Let's consider an example:

\begin{equation*} a=\mathtt{tore}\qquad b=\mathtt{tag} \end{equation*}

Trivially, we can transform tore into tag by four delete and three add operations: First delete all letters and then add the three letters t, a, g. This results in seven edit operations. So each sequence of edit operations that takes us from tore to tag has a certain cost, i.e. the number of additions, replacements, and deletions.

However, we are interested in the shortest/minimum sequence of edits which in this example has three edit operations: Keep t (no edit operations), replace o by a, replace r by g and delete e.

Let us discuss the edit distance problem more formally.
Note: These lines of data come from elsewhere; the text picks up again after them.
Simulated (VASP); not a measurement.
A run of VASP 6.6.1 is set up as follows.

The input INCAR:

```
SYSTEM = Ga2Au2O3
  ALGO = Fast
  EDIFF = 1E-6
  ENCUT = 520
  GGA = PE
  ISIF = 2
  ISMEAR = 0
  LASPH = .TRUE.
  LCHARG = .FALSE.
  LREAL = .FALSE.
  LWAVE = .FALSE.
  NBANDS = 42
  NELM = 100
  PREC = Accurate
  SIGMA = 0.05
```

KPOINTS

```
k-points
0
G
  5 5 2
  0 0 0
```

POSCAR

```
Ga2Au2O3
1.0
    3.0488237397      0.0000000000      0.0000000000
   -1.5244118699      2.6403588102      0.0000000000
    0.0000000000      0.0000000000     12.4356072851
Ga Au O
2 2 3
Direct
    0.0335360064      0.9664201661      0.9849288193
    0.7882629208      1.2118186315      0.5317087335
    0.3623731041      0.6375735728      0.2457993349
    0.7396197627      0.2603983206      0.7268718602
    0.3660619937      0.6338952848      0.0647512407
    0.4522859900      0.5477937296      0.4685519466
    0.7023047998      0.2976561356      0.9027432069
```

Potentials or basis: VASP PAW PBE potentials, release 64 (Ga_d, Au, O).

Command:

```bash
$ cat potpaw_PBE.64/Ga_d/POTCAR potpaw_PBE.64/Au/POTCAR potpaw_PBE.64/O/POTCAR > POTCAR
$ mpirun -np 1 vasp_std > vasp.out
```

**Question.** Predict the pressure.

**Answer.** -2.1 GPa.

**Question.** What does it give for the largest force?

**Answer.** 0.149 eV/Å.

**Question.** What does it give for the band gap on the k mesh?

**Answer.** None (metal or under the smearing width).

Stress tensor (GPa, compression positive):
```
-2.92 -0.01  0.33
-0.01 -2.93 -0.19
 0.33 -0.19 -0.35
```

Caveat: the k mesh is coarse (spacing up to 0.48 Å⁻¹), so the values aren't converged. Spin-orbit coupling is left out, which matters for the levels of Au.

Definition 5.4.3. Minimum Edit Distance.

The minimum edit distance of two words \(a\) and \(b\) up to positions \(i\) and \(j\) is defined as follows:

\begin{equation*} \begin{array}{lcl} \edist_{a,b}\amp:\amp\{0,\dots,|a|\}\times\{0,\dots,|b|\}\to\Nat \\ \edist_{a,b}(0, j) \amp \mapsto \amp j \\ \edist_{a,b}(i, 0) \amp \mapsto \amp i \\ \edist_{a,b}(i, j) \amp \mapsto \amp \min \begin{cases} % TODO@hack: Hier müsste meiner Meinung nach vom Sinn her die Wörter anfügen und löschen getauscht werden \edist_{a,b}(i-1,j) + 1 \amp \text{delete} \\ \edist_{a,b}(i,j-1) + 1 \amp \text{add} \\ \edist_{a,b}(i-1,j-1) \amp \text{if } a_i = b_j\qquad \text{ keep} \\ \edist_{a,b}(i-1,j-1)+1 \amp \text{if } a_i \ne b_j\qquad \text{ replace} \end{cases} \end{array} \end{equation*}

From the recursive definition of \(\edist\) we can see that some partial results are used multiple times. Hence, we will also use to memoization to compute the edit distance of two words efficiently. Let us apply Definition 5.4.3 to the example above.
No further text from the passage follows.